How to Repin Marine Electrical Connectors
A step-by-step guide to repinning your boat's marine electrical connectors
Most marine-engine harnesses and many electrical accessory wires now come equipped with plug-and-play connectors that help make short work of rigging jobs. These connectors easily snap together or into an electrical port. They can just as easily disconnect by pressing on a small tab to release the snap-lock.
Connectors from companies such as AMP, Bosch, Deutsch, Furukawa, Sumitomo and Yazaki contain multiple terminal pins—female terminals on one-half of the connector, with corresponding male pins on the other half—that are connected to wires and retained within impact-resistant, nonconductive plastic housings. Rubber seals at the wire/pin connection and on the mating surface of the connector help prevent water intrusion and keep corrosion at bay. These connectors are also designed to minimize electrical resistance, which can prove critical in digital applications.
However, sealed connectors are not fool-proof. Wire insulations can chafe and corrode. And in extremely damp conditions, moisture can eventually seep inside the connectors and corrode the terminal pins. If this occurs, you can replace the damaged pins inside the connector, saving the expense and trouble of buying and installing an entirely new harness.
Repinning a connector is an easy job once you have the right terminal pins, wire seals and tools, though it requires patience, good lighting and perhaps a magnifying glass. Here’s how we proceeded after discovering corroded pins inside the female side of a Sumitomo DL 090-series 16-pin sealed connector on the main electrical harness of a Suzuki DF200AP outboard engine.
Skill Level: 2 of 5
Finish Time: Approx. 15 minutes per terminal pin
Tools and Supplies
- Terminal pins ($0.24 each for DL 090-series female, $0.19 each for DL 090 male, cycleterminal.com)

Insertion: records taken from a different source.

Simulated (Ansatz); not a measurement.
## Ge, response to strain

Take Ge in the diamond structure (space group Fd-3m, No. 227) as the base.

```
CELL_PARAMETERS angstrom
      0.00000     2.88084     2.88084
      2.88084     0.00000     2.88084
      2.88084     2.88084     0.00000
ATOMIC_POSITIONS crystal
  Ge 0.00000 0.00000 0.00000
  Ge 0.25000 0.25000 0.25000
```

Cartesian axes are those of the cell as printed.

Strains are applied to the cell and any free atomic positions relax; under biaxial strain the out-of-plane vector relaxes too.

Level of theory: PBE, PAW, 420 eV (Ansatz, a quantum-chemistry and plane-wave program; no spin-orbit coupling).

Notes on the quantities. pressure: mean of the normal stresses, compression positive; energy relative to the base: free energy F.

- Rubber wire seals ($0.17 each for DL 090-series for 18 to 22 AWG wire, cycleterminal.com)
- Terminal extractor tool ($7.85, tecratools.com)
- Terminal pin crimping tool ($33.95, cycleterminal.com)
- Wire cutters/strippers
- Magnifying glass
There are myriad sealed connectors using different styles of plastic housings, terminal pins and rubber wire seals. To find the right items, ask your boat dealer, who might order them for you. In our case, we searched online and found cycleterminal.com. By perusing the photos on the website, we found the same two-part connector, as well as the male and female terminal pins and rubber seals that fit the 18 AWG wire on the electrical harness. Within four days, the parts arrived, and we were almost ready to proceed.
In order to move ahead, you will also need a couple of comparatively inexpensive tools to repin a connector. One is a terminal extraction tool, a narrow flat blade that inserts inside the small terminal hole and lifts the tiny plastic tab that snaps over the pin to hold it in place. We ordered cycleterminal.com’s ET120 for this. The other tool is a special crimper with B-shaped dies for the bare wire crimps. We ordered the ECT47 to crimp the pins to the exposed wire and crimp the rubber seal to the wire insulation.
Tip: Before creating a final crimp, it pays to get some spare wire (the same size as the harness wire) and a few extra terminal pins and wire seals to practice and perfect your crimping technique.
With the two-piece connector snapped apart, use a pair of needle-nose pliers to gently pull out the white plastic secondary retainer inside the plastic female connector housing. This will give you access to the terminal pins within the connector. Insert the terminal extraction tool blade between the affected pin and the small plastic tab holding it in place. Apply gentle lifting pressure to the tab while carefully pulling out the corresponding wire from the back of the connector. It might help to have a friend pull on the wire while you lift the tab.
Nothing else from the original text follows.